Taste, which operates 13 Starbucks outposts in Johannesburg, Pretoria and Durban, has concluded that it would need to spend $47 million and build as many as 190 more cafes in the country over the next seven to eight years—an investment Taste says it can’t afford.

Customers queue outside South Africa’s first Starbucks outlet in Johannesburg on opening day April 21, 2016.

Following a detailed review, “it has become evident that the capital investment required for this expansion strategy cannot be secured, given the current structure of the business and existing market conditions,” the company said in a statement.

A consortium of investors led by one of Taste’s independent directors has agreed to buy the South African rights to Starbucks for just $473,000. The group said in a statement it is “well-funded” and plans to “build Starbucks stores at pace.” It would need to be for any chance of success. By some estimates Taste invested nearly $100 million into its food businesses which includes the Domino’s Pizza brand.

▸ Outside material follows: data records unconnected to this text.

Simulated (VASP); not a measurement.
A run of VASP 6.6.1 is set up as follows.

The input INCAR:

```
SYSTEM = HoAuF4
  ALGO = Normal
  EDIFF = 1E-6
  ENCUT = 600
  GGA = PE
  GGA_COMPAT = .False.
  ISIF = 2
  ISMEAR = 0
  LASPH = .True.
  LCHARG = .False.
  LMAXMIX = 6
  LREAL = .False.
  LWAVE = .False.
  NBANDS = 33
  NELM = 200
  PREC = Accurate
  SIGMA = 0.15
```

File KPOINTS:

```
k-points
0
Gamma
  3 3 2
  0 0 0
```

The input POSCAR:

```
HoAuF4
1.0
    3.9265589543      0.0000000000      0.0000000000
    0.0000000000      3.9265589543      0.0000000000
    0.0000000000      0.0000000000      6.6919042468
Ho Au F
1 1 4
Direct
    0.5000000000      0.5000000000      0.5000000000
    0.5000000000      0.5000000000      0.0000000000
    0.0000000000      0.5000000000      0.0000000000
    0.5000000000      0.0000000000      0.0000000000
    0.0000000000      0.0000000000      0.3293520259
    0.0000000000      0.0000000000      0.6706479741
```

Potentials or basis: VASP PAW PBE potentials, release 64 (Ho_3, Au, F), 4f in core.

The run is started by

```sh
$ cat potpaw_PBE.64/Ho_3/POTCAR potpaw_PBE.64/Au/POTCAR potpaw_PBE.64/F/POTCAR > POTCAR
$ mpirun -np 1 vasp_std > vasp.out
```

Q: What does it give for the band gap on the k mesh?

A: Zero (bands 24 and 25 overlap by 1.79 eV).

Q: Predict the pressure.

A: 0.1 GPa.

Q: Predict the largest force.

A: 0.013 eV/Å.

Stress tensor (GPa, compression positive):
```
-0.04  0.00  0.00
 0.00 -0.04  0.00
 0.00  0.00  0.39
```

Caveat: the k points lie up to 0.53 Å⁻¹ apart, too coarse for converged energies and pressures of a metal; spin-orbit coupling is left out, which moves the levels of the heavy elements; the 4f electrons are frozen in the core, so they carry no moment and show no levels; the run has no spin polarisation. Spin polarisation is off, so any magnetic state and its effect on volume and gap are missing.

Starbucks gained a foothold in South Africa in 2010 when it licensed its drinks for sale locally in parallel with the republic’s hosting the FIFA World Cup. Four years ago, the company announced that it would partner with Taste to build a stand-alone store in Johannesburg that became the first Starbucks location in sub-Saharan Africa.

Missing the mark

Taste, which also plans to part with the South African rights to the Domino’s Pizza chain, has struggled to operate Starbucks at scale. Though the company’s Starbucks stores narrowed their loss in the year that ended Feb. 28, same-store sales fell 19%, to $3.5 million, “due to a combination of constrained consumer spending and the settling of revenues post the brand launch honeymoon period, which is typified by exaggerated revenues,” Taste said in its latest annual report.

Last year, Taste, which also has a jewelry division (that it reportedly considering selling two years ago to focus on food) raised roughly $27 million to help fund the cost of building additional stores for both Starbucks and Domino’s that it said were needed for the food division to achieve profitability.

Taste also retooled the Starbucks rollout with steps that included the addition of a blonde roast in response to requests from customers for mellower coffee.

“Two-hundred stores is a big punt and they kind of maybe fell short,” says Jordan Weir, an equity trader at Citadel Investments in Johannesburg. “I think they just couldn’t get their franchise business down as to how to roll out and how to sustain them.”

As Taste itself underscored, the troubles at its coffee business partly reflect the challenges of the South African economy, which has not grown by more than 1.5% in any year of the company’s rollout.

Add to that competition among purveyors. Starbucks squares off locally against such homegrown chains as Vida e Café, which operates 305 stores nationwide, and Seattle Coffee Company, which started in the U.K. in 1993, arrived in Cape Town three years later, and now has more than 85 cafes countrywide. Starbucks’ stores reportedly cost more to set up and run than those of its competitors.

South Africa also has a wealth of independent roasters and cafes. “To a great degree, when [Taste] took on Starbucks, from the brand it built in America, the guys just assumed that the brand would influence the revenue stream coming in,” Weir notes.

Starbucks, which operates and licenses roughly 30,000 stores in 78 cities worldwide, says it remains committed to expanding its South African footprint.

“We’ve been encouraged by the enthusiasm we’ve seen for our brand in South Africa,” the company said in a statement, adding that the sale of the franchise “will provide the necessary capital to achieve our ambition of up to 200 stores.”